There is an elephant in the room with us today. We have studiously attempted to work our way around it and even left it unremarked. But the fact is, Chevron and Brand X permit executive bureaucracies to swallow huge amounts of core judicial and legislative power and concentrate federal power in a way that seems more than a little difficult to square with the Constitution of the framers' design.

Quote, maybe the time has come to face the behemoth, end quote. That sounds to me like again, you are going a step further and talking about overturning a major precedent. I want to know if that's what you mean, if you think it should be overturned, and if you've considered the ramifications of that when Justice Scalia himself was the original champion of the Chevron doctrine.

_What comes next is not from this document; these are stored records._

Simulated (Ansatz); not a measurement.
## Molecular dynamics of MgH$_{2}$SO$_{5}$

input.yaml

Senator, all I can do is explain to you why I was concerned about Chevron in that case. And I was concerned because again, we had an undocumented immigrant who was following judicial precedent --


I really do understand the facts. But I want to know why you did a concurring opinion to your own opinion in order to make this broader sweep, and talk about you said, the time has come to face the behemoth. You were clearly talking about overturning Chevron.


Senator, I'm trying to answer your question as best I can. And I was concerned about the due process implications that arise in cases like Mr. Gutierrez, where an individual, who isn't aided by an army of lawyers or lobbyists -- can they anticipate changes in law by agencies back and forth willy-nilly, even to the point of overruling judicial precedent.

And that's a due process concern I raised. I raised an equal protection concern about the ease with which individuals like Mr. Gutierrez can be singled out by political branch in a way that judges are supposed to protect. I raised a separation of powers concern about whether judges should be the ones saying what the law is.


But as a Supreme Court justice, if you were to make this decision to overturn Chevron, would you consider the implications on an all of the cases in the U.S. and in the rules and the uncertainty it would create?


Oh, goodness Senator -- yes.


Would you overturn it? Is that what you're -- is that what this means when you talk about, maybe it's time to face the behemoth?


Senator, my job as a circuit judge is when I see a problem, I tell my bosses about it. Like any good employee. And my job is there, as I conceived it, was to say hey, listen, look at some of the implications, the real world implications of what we're doing here.


OK, but you would be the boss if you were the Supreme Court justice. And what rule do you think should replace it? Should we have de novo review? Is that better? What do you think should replace Chevron, deference?


Senator, I don't prejudge it. I can tell what did preexist it was Skidmore deference, which was written -- an opinion written by Justice Jackson, actually. That's what preexisted. So there was deference before. And we had the administrative state for 50 years. And agencies would issue rules and decisions.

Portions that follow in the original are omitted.